Not surprisingly, they all tasted pretty much the same. Which is to say, awful. Okay, maybe not awful, but definitely bland and tasteless. I can’t believe that babies really like this stuff. Maybe it’s just that they’ve never tasted real food, so they don’t realize how they are being hoodwinked into eating this orange goop. I’ll bet that’s what’s really behind the “Terrible Twos:” this is when the kid figures it out. He’s sitting in the highchair, dutifully swallowing spoonful upon spoonful of Strained Mixed Vegetables, and gradually he notices that everyone else is eating something different. Maybe it’s Curried Chicken Kabobs, perhaps a Rib Roast Braised in Wine, or even just a simple hot dog on a toasted bun. But whatever it is, it sure beats Strained Mixed Vegetables, day after day after day. Now that the kid realizes he’s been duped, he’s mad as hell, and he’s not gonna take it any more!

So, getting back to our meal with the baby: when he arrived, he was hungry, so I took out a jar of Strained Mixed Vegetables, and we went outside on the deck and sat at the patio table, and Norman and I prepared to feed him. Since we hadn’t bought a high chair yet, Norman held the baby on his lap, and I tried to spoon Strained Mixed Vegetables (orange goop) into the baby’s mouth. He had an interesting habit of putting his hand in his mouth after every spoonful of food, and then taking his hand out and rubbing his head or his eyes or pretty much anything else within reach. So of course, much of the Strained Mixed Vegetables went onto his hair and in his ears and on Norman. The dog, who wasn’t stupid and figured out the very first time that the baby ate a meal at our house that this would be a good meal for her as well, helpfully licked off the stuff that was on the baby's legs and feet, which of course tickled and was completely engrossing, so it took the better part of an hour for him to finish just that one little jar of Strained Mixed Vegetables.

I also gave him some plain spaghetti, which he grabbed off the plate with his fist and tried to stuff into his mouth, but he hasn't quite got the part about opening his fist while the food is actually in his mouth, so he just put his fist in there and then took it out again and THEN opened it, so he smeared the spaghetti, now tastefully garnished with a delicious sauce of Strained Mixed Vegetables (orange goop), all over his face and his head and Norman’s shirt, and dropped most of it on his feet and the ground. He kept craning his neck and squirming around on Norman’s lap to try to see the dog, who was walking around under the table looking for more food, and each time he twisted around, he grabbed onto Norman’s shirt or his arm or even his neck for balance, so by the time he was done eating, both he and Norman could have used a bath. It was entertaining, though, and the dog was very happy.

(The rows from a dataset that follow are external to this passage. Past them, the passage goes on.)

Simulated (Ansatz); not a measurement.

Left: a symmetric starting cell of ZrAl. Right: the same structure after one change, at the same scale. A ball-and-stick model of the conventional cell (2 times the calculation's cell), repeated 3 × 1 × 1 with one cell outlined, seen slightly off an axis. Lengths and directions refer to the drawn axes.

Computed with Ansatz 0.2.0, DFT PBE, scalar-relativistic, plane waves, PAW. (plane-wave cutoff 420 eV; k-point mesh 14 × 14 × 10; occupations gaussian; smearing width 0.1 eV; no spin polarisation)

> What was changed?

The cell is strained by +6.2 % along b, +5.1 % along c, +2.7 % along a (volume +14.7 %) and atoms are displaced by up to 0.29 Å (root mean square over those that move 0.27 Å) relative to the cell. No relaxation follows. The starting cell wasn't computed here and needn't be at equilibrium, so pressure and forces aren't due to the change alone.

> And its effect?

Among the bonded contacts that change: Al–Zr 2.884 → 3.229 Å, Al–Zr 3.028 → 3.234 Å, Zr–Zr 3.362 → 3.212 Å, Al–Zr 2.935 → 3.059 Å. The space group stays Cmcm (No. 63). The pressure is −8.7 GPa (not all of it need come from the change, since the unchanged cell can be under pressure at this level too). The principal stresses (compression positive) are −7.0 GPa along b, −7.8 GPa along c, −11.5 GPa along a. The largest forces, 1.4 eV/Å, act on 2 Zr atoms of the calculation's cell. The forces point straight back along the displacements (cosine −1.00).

Just as the baby was finished and I had wiped him off, our son-in-law showed up on his way home from work, and I handed the baby to him, and the baby promptly spit up partly-digested Strained Mixed Vegetables (now also mixed with spaghetti) all over his father’s shirt. (It might have had something to do with the fact that his father was throwing him in the air. But I could be wrong about this.)

Great Moments in Cooking, Vol. 1

Great Moments in Cooking

Moment #1

I was making matza meal rolls from my mother-in-law's recipe. First you boil water with a little oil in it, then you add matza meal and eggs. It says "let cool" and "form into balls," but I was in a hurry, and not thinking, so I stupidly ignored the “let cool” part and stuck both my hands into the mixture and it was HOT! I yanked them out instantly but one little piece of dough stuck to my finger and now it's burned.

Moment #2

I took a roast out of the oven, and a half-hour or so later I took it downstairs to put it in the chest freezer. I opened the top and started to put the pan in—and the pan tipped and the gravy spilled all over the inside of the freezer and all over the other food. I had to take everything out, set it down on the basement floor (if we didn't have bugs down there before, we will now!), and wipe out the inside of the freezer with a sponge and a roll of paper towels.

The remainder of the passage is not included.